To be clear the idea that I would have somehow not provided the link to the SSE website in order to prevent people from reading the SSE side of the story is absurd. Anyone interested could have typed Seed Savers Exchange into Google and come up with the link in a few minutes themselves. The SSE side of the story was also not particularly what I was talking about, but it was what you and Martin talked about which is why you both gave links. There were no secrets in this discussion.
I don't particularly agree with you that the board letter was '75% indisputable in its facts'. I think it was like Kent's letter making their own argument, didn't really address much of Kent's letter and was pretty light when it comes to providing evidence to support their statements. I also think their statement was pretty inflexible and didn't show any signs of coming to any sort of compromise with either Kent or the people who don't want their seeds deposited at Svalbard. They certainly didn't provide a link to Kent's point of view!
Even if you look through the statements made by the different people in that link, many of them did not choose to actively support the board or didn't have strong criticism for Kent (or were only critical over this one letter or the letters in general). Most of them did not offer very strong support for the Svalbard deposits, if any at all. In fact, I've hardly seen any support anywhere for the Svalbard deposits.

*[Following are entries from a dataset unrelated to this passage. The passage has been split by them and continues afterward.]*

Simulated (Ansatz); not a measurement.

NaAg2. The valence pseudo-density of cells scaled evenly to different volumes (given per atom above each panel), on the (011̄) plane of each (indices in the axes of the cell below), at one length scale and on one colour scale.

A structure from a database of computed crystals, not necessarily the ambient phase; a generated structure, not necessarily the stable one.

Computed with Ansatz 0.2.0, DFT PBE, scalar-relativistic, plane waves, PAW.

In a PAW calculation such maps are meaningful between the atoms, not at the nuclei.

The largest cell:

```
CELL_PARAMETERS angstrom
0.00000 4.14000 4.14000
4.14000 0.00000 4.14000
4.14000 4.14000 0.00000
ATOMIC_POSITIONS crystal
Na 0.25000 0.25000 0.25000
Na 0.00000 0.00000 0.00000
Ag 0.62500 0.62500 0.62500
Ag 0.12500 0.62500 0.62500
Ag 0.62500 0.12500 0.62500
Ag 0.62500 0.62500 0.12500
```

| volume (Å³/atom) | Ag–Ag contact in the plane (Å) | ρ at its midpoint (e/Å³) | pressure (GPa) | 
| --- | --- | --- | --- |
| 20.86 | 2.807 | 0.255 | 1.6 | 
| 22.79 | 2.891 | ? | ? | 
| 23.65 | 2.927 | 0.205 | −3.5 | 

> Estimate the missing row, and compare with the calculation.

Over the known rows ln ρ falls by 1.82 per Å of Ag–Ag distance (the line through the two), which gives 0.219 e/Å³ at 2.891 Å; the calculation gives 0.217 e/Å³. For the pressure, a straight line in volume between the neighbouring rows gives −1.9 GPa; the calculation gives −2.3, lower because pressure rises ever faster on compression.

There are really lots of compromises to be made here. If there was a problem with the way Kent ran the SSE, then he might return as an advisor or board member. The seeds could be deposited somewhere there isn't such a contentious treaty covering them. Instead of forcing Kent to mail his letters to all the SSE members, the SSE could distribute them in one of their publications.
The only thing that's really preventing compromises like these are the SSEs refusal to acknowledge that anything Kent says could be right, or even to just pick up the phone and call him. My personal experience with the SSE is this is how they treat their members and forum participants too, and this is the biggest problem I have with them.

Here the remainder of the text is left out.